Methanol to olefins
(MTO) reaction over H-RUB-50 zeolite, an eight-membered
ring (8-MR) and cavity-type zeolite, presents higher selectivity for
ethene. The host–guest interaction was dissected and used to
explain the cavity-controlled reaction route and product selectivity.
By the aid of the in situ 13C MAS NMR spectroscopy, GC-MS, 12C/13C-methanol switch experiments, and theoretical
calculations, the methylbenzenium cations, methylcyclopentenyl cations
(triMB+, tetraMB+, and triMCP+),
and their deprotonated forms with less methyl groups substitution
were captured over LEV zeolite and confirmed as the critical reaction
intermediates. The energetic span model was employed to identify the
preferred reaction mechanism and provide the theoretical evidence
to understand product selectivity. The side-chain methylation mechanism
was theoretically predicated to be the energetically favorable route
for olefins generation with the participation of these active intermediates.
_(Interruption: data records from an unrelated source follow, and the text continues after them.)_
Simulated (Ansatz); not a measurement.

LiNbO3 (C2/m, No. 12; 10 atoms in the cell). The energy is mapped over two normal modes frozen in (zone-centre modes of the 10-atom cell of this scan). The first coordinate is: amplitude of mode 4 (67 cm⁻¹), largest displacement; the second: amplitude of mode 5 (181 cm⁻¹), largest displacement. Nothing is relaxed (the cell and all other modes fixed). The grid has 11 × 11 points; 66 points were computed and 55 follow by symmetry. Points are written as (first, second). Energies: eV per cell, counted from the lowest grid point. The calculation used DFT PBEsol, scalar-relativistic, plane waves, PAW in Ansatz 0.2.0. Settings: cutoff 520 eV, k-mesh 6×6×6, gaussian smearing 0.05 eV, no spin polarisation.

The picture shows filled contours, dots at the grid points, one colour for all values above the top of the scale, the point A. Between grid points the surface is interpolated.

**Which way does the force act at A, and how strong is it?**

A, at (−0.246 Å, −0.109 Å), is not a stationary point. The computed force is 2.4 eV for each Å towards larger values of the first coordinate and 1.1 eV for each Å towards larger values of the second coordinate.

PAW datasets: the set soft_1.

Paring cycle with trimethlycyclopentadienyl cation as the intermediate
makes less contribution to ethene formation due to the relatively
large energy span. Based on the overall evaluation of the catalytic
cycle, the difference of energy span of the whole reaction pathway
for ethene and propene formation can give direct theoretical evidence
for product selectivity. Additional study to the steps for generating
precursors of ethene and propene offers extra support on the understanding
of product selectivity and the dominant generation of ethene. This
study captured the critical intermediates and established a rational
and energetically feasible route of light olefins generation from
MTO reaction over H-RUB-50. More importantly, it is exhibited that
cavity controls the product selectivity via the important steric constraint
for the formation of critical intermediates and the proceeding of
critical reaction steps, based on the understanding of the host–guest
interaction of the cavity-type zeolite catalyzed MTO reaction.